NZD/USD halts its three-day winning streak, trading around 0.6170 during the early European session on Thursday. The decline of the NZD/USD pair could be attributed to the advancement of the US Dollar (USD) after the hawkish hold from the US Federal Reserve (Fed) on Wednesday. Investors await the US weekly Initial Jobless Claims and Producer Prices Index (PPI) on Thursday to gain further impetus on economic conditions in the United States (US).
The Federal Open Market Committee (FOMC) left its benchmark lending rate in a range of 5.25%–5.50% for the seventh time in a row at its June meeting on Wednesday, as widely expected. Fed Chair Jerome Powell said in a press conference following the Fed's decision that the restrictive stance on monetary policy is having the expected effect on inflation. "So far this year, we have not gained greater confidence on inflation to warrant a rate cut," Powell added.
The US Dollar Index (DXY), which measures the value of the US Dollar (USD) against six major currencies, edges higher to near 104.80, possibly supported by the rebound in the US Treasury yields. 2-year and 10-year yields on US Treasury bonds stand at 4.76% and 4.32%, respectively, at the time of writing.
In New Zealand, Electronic Card Retail Sales dropped by 1.1% month-over-month in May, a steeper decline against April's 0.4% decrease. However, on an annual basis, the decline was 1.6%, significantly less than the previous year's 3.8% drop.

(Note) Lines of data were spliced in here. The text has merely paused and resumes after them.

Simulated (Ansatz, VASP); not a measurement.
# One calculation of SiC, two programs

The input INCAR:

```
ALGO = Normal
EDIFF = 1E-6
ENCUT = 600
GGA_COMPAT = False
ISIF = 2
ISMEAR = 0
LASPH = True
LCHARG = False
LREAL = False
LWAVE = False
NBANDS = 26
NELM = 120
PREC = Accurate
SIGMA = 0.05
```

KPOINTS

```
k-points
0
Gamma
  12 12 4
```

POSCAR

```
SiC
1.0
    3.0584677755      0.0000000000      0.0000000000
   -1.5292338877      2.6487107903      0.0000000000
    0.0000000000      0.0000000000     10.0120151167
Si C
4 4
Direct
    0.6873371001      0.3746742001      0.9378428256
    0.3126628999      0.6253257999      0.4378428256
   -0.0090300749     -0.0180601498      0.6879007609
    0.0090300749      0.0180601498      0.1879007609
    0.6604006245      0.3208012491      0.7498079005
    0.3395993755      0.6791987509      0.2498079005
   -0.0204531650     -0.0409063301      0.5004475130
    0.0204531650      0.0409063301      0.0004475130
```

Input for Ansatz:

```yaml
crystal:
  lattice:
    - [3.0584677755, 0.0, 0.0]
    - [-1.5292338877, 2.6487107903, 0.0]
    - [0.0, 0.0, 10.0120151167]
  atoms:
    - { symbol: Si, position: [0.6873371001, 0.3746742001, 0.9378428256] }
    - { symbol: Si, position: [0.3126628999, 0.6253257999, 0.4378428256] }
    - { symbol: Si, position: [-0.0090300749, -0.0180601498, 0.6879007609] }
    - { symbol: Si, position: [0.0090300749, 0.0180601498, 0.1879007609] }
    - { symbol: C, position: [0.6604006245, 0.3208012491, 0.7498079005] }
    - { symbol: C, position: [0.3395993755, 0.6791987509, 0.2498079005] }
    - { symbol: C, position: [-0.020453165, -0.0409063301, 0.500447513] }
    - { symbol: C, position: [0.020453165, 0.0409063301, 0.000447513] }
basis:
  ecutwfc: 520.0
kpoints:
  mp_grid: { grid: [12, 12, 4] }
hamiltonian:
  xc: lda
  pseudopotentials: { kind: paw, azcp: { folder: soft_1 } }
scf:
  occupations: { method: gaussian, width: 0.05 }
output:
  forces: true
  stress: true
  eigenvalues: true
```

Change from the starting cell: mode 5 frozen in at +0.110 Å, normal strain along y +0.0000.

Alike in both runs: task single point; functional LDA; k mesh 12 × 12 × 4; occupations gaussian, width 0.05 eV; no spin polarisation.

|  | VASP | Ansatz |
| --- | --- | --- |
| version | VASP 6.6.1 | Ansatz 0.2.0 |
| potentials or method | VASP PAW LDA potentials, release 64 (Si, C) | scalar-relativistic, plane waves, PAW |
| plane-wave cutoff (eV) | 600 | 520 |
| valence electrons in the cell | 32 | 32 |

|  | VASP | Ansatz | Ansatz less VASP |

The Reserve Bank of New Zealand (RBNZ) indicated that it has no plans to reduce rates in 2024, with any rate cuts unlikely until mid-2025. Despite facing economic challenges, policymakers have warned that there are still upward risks to inflation. According to a Reuters report, the bond futures market is pricing in about a 44% chance that the RBNZ could ease policy as early as October this year.